In no event, the payment shall be suspended or be compensated without the Company’s prior written consent.

Any payment made will be first attributed to the oldest due amounts.

The Company reserves the right, at any time, according the risks, to set a limit, to demand specific payment terms, or guarantees not specified in the order confirmation.

Any change in the terms of payment originally fixed is subject to approval by the Company.



The delivery is made according to the order through direct delivery of the goods to the Buyer, availability notice, delivery to the shipper, or picking up at the Company’s head office. Delivery is considered executed when goods are accepted by the Buyer, his agent or carrier.

The deliveries are made according to the availability and the arrival order.

The Company is entitled to make partial or full deliveries.

Lead times are mentioned in the quote or in the order’s approval as accurately as possible and according to the supply and port possibilities. The lead time given is non-liable and approximate.

The Company declines any responsibility for delays in the delivery due to carrier or any specific circumstances: weather conditions, strikes, and any other unplanned events.

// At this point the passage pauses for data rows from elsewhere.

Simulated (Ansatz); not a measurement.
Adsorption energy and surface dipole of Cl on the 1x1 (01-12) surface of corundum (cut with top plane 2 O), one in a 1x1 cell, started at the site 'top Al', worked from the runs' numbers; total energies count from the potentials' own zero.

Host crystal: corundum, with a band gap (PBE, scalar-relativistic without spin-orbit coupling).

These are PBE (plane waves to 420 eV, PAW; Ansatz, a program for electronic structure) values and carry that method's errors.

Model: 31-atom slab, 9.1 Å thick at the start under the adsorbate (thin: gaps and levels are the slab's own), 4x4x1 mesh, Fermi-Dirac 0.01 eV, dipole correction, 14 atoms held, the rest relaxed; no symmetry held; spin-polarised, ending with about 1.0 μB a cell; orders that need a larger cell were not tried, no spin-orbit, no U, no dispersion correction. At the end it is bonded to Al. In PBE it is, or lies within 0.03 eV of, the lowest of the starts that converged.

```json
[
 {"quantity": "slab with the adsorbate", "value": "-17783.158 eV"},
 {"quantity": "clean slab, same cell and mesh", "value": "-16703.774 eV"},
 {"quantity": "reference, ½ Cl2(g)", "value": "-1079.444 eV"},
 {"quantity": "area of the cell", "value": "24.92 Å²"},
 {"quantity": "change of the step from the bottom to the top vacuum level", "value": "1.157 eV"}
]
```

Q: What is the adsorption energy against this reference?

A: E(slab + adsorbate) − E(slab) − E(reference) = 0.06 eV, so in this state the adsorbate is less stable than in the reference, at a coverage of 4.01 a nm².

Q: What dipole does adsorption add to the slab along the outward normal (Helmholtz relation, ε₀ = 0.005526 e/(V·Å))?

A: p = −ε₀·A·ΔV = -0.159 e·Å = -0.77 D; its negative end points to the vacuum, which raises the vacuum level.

Delays in delivery shall not lead to penalties, compensation or cancellation of the orders in process.

However, if 16 weeks after the approximate date of delivery and after a formal notice sent to the Company demanding the delivery within 15 working days remained without response, the goods were not delivered; the sale shall be cancelled by one or the other part. The Buyer shall obtain the return of the deposit made excluding any other compensation or damages.

The Company shall not fail to keep its contract obligations, if its execution has been delayed, hampered or stopped by an unforeseeable or force majeure event.

Unforeseeable and force majeure events are any event or circumstance that are unplanned, unforeseeable, not related to the parties, unavoidable, independent from the parties’ will, and that cannot be avoided by the parties, even though all the reasonably possible efforts.

The Company will informe the buyer, in due course, of the events and circumstances stipulated hereinabove.

Hypothetically, the delivery on time may only occur if the Buyer is up to date regarding his obligations toward the Company, whatever the cause may be.

Risks during shipping are supported by the Buyer, whose obligation, in the event of damage, loss, or missing goods, is to report any necessary fact or reservation or to have recourse to the responsible carrier.

Buyer can choose to be delivered to the billing address or any other specified address.

Delivery is charged to the Buyer.

Risks during shipping are supported by the Buyer and the Company cannot be held liable for the losses and damages occurring during the shipping and failing to deliver at a specific date.

The Buyer commits to pick up the goods within 15 days after noticing that they are ready.

After this period of time, charges equals to 1% for the storage of the goods will be applied if the Company has not received delivery instructions.

The delivery date specified in the quotation or order’s confirmation, or any other place is approximate and not contractual.

The Company cannot be held liable to the Buyer for any loss or damage and any failure to deliver on a specific date.



Risks during shipping are supported by the Buyer who must verify at delivery the quantity and the general aspect of his goods, to report reservations on the delivery slip and to confirm them by registered letter with acknowledgement receipt to the carrier within 2 days after goods delivery.

The Company retains ownership of all goods delivered to the Buyer until payment in full of all the orders placed with the Company by the Buyer. This clause is a main condition of the contract. Ownership transfer of the sold goods is subject to the Buyer’s full payment of the price at due date.

Once the goods have been manufactured or incorporated into another product, the resulting product remains the ownership of the Company until full payment of all debts between the Company and the Buyer, in virtue of the business relationships or till the full payment of the balance.

Before transferring the ownership, if the Buyer, a legal or natural person, is under sequestration or liquidation, the Company may with the consent of the Buyer enter into the Buyer’s office to take back the goods.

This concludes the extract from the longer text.